PNW Landscape Plant Guide

brought to you by the plant geeks at Calendula Farm

Thimbleberry (Rubus parviflorus)

Many hikers of Pacific Northwest trails know Thimbleberry. It’s one of the two most well known native wild raspberries. Strong opinions are held regarding Thimbleberry or Salmonberry being the best. We’re not going to beat around the bushes here. We side with the Thimbleberry. It has a rich, deep, complex raspberry flavor, and the plant does not produce a ton of berries, the scarcity of which makes them even more enjoyable.

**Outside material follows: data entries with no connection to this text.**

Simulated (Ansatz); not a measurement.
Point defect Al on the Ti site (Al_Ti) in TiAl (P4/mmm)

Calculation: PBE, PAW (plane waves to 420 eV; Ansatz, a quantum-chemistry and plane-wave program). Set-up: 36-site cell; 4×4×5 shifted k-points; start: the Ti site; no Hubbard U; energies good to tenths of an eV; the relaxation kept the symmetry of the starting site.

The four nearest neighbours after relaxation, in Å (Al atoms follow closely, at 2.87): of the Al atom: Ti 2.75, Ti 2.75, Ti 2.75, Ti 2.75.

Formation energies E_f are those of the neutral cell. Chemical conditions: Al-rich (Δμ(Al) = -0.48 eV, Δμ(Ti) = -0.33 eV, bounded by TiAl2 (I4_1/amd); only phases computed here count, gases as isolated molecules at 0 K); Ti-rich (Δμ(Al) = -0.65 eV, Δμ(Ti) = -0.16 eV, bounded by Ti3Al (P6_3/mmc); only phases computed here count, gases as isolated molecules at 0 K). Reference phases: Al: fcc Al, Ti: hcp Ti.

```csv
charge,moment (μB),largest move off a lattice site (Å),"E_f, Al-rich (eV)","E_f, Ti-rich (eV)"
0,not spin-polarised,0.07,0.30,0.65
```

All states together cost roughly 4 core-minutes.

Thimbleberries are hikers’ treats partly because their happy place is growing along trail edges, forest clearings, and roadsides. They love tucking in as understory plants at the open edges of forests where they get some shade on their backsides and some sun on their faces. They grow 2-3 feet tall and, like any raspberry, want to keep sending up new shoots to form a colony. In a well watered in a civilized garden they will spread quickly. If they push too far, use a shovel to chop the colony back to a preferred size. Thimbleberries work best in the urban landscape as a background plant or in a back corner under trees where they can fill in and define the boundary of your kingdom.

Thimbleberries have 1.5 inch flat white flowers which appear in late May and well into June. These turn to berries in a dome shape, sort of like half of a regular raspberry. The berry starts out pink and transitions to orange, then ripens in late June to deep red, sweet and wonderful.